Federal Agents target objects, not looters

These grinding stones had been used by some to line their driveways
These grinding stones had been used by some defendants to line their driveways

The Salt Lake Tribune follows up on the status of the objects seized during the four-corners antiquities operation. The Federal government seized some 6,000 allegedly-looted antiquities, but has no clear victim or community to return them to in most cases.

The Salt Lake Tribune has video of a curator for the Bureau of Land Management supervising the warehouse where these objects are located. She shows the corn grinding stones which were removed from their context and had been used by some of the defendants to line their driveways.

Changing the attitudes in these communities is a crucial step to reducing the looting. And Federal officials are primarily seizing the material, without it seems the benefit of any broader education initiatives or criminal sanctions:

In Blanding and surrounding counties, residents once openly gathered artifacts and such collecting was considered a legitimate family activity. The laws changed in the 1970s, criminalizing the removal of artifacts from tribal and federal land.

But looting persisted, to the dismay of archaeologists and American Indians. Graves were a favorite target because they tend to yield intact objects buried with the dead.
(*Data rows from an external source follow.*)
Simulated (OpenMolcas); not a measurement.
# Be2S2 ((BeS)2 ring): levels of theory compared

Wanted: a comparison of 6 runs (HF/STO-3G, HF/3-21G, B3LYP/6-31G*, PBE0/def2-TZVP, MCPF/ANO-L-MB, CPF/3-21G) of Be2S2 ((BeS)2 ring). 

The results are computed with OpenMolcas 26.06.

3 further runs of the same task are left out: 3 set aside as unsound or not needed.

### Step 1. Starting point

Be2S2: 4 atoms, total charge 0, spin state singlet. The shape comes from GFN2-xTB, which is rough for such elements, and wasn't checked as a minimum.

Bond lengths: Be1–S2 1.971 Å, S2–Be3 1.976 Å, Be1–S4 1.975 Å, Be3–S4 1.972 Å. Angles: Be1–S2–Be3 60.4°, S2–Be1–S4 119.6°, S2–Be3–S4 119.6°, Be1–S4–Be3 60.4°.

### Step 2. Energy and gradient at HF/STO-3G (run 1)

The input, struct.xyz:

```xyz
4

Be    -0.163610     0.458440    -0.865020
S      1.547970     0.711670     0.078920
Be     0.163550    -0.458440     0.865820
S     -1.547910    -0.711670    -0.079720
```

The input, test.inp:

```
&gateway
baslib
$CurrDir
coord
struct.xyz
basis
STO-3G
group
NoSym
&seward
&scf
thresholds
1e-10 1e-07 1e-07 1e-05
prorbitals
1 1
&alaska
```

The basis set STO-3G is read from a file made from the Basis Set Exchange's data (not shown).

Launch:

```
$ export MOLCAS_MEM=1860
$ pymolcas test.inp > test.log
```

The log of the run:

The point of the “Operation Cerberus” investigation was not to jail looters, BLM officials said, but to rein in the illegal antiquities trade.

“You can’t put [an artifact] back, but it is forever out of the black market. This effort was to start unraveling it where it started,” said Smith, an archaeologist who served as BLM’s Canyon Country district manager at the time of the 2009 raids.

Will simply securing objects, without seeking to prosecute and jail individuals be an effective criminal response? It remains to be seen, but indications from the communities themselves seems to suggest that the local communities have not embraced the Federal government’s position.

Brian Maffly, A trove of looted artifacts, five years after BLM raids in Utah, Salt Lake Tribune Jun 29, 2014.